[Stoves] Toward sensible performance metrics (From Irrelevant lab testing - for what purpose?)

Crispin Pemberton-Pigott crispinpigott at outlook.com
Sun Jun 4 13:34:07 CDT 2017


Dear Nikhil



Referring to the attachment only: It would, with only a couple of dozen edits, make a very modern policy information piece. Well done.



I will add one bone to pick over (emphasis):



Energy poverty: Users’ inability to transition to “modern energy” with minimal expenditure of time and effort in fuel access.” This inability is considered to be primarily financial – the capital cost of making the transition up to the level that modern energy becomes the primary or exclusive source of lighting and cooking/heating. The qualification about time and effort is added to discount situations where a customer may have to walk a great distance to fill a fuel container or charge a battery. Other physical and economic barriers may also limit the transition – e.g., unaffordability of housing where a utility may agree to connect an electric meter or a gas company agree to register a customer.



+++++++++



Something that impacts the usability of LPG is that public transport (in South Africa for example) will not permit one to carry an LPG cylinder. Minibuses, the ubiquitous transport method, don’t allow them as too dangerous.
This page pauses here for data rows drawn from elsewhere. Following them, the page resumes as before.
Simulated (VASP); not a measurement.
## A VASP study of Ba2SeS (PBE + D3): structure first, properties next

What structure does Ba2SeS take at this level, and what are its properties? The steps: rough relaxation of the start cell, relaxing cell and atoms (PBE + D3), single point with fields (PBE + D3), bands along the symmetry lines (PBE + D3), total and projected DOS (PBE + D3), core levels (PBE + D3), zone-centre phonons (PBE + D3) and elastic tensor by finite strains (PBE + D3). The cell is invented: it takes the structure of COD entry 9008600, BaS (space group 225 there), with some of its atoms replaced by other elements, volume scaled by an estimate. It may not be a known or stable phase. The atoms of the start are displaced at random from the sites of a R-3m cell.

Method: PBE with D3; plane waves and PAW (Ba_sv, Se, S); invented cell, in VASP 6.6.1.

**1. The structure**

They will transport batteries, wood, charcoal, wood pellets, even containers of battery acid (a common additive to home-brewed drinks). So that is a discount situation for that particular fuel.



It is also worth pointing out that disconnect, a de-linking, has been achieved between several solid fuels and emissions. Much of policy affecting stoves is founded on the belief that there is a energy ladder and that solid fuels are at the bottom of it. This is simply no longer true. In the US and Europe people are moving ahead to solid fuels – unprocessed in many cases. It is not true that they are all uniformly ‘polluting’. The Masonry Heaters Association has done a great job demonstrating not only that they can build fixed stone/brick installations with extremely low emissions from raw wood, they have test methods that are acceptable to the EPA, which might mean acceptable to state and local jurisdictions.



‘Access to modern energy’ is developing into a broader church.